Amazon Feature Raises New Privacy Concerns

Amazon Feature Raises New Privacy Concerns

( – The nation is on high alert regarding cybersecurity in the wake of recent attacks on American infrastructure. Early May brought with it a devastating attack on one of the nation’s most important fuel pipelines. That attack cost Colonial Pipeline $5 million in ransom and raised gasoline prices due to the resulting shortages.

On June 1, the White House announced that hackers targeted a major meat processing company called JBS USA Holding over the weekend. As a result, the company had to suspend operations nationwide at its plants. Shortages are all but assured, with Bloomberg reporting JBS processes nearly 25% of the nation’s beef.
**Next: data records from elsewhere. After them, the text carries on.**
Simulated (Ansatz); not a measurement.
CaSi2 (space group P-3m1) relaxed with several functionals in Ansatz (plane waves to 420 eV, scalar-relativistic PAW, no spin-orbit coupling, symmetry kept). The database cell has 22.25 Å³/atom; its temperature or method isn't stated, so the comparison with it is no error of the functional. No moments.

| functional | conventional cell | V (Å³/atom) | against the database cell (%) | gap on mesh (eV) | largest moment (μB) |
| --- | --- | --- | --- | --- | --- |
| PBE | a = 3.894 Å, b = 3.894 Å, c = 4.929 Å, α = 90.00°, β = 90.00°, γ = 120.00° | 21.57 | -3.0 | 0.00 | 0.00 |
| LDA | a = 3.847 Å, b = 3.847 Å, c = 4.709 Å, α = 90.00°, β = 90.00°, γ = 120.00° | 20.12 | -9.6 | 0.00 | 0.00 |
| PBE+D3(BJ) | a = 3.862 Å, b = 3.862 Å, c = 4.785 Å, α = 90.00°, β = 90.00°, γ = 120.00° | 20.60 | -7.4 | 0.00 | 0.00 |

With these kinds of alarm bells ringing, it is a bit stunning to learn that Amazon may be putting individuals and households at risk.

New Amazon Feature Raises Concerns

News outlets began reporting on a new program from the marketplace giant called Amazon Sidewalk. The company promotes it as a “shared network” that helps your internet-enabled devices operate better at home and beyond. Amazon Echo devices, Tile trackers, motion sensors, lights, and security cameras connected through the internet supposedly can benefit from the system.

However, it’s what is happening behind the scenes that have people concerned.

How Amazon Sidewalk Works

Amazon Sidewalk operates by creating a low-band network with your neighbors’ internet service using a device called Sidewalk Bridge. What it does, in reality, is connect your Wi-Fi to your neighbors’, creating a stronger network through their combined bandwidth.

Amazon claims its new system will give users peace of mind by increasing the connectivity of devices. It also says the Sidewalk was “designed with multiple layers of encryption” to protect user privacy.

However, some internet security and privacy experts have raised concerns about its safety. Jen King of the Stanford Institute says she’s concerned Amazon’s greater “motivation” is the creation of a “private surveillance network.” Privacy expert Ashkan Soltani even says he thinks the system could be part of an effort by Amazon to dominate global internet services.

Here’s the kicker, you have to opt-out of this feature if you own an Amazon Echo or other connected device used by the program. By default, you waive your right to keep your internet service to yourself. That sounds like it could be a stunning invasion of privacy, doesn’t it?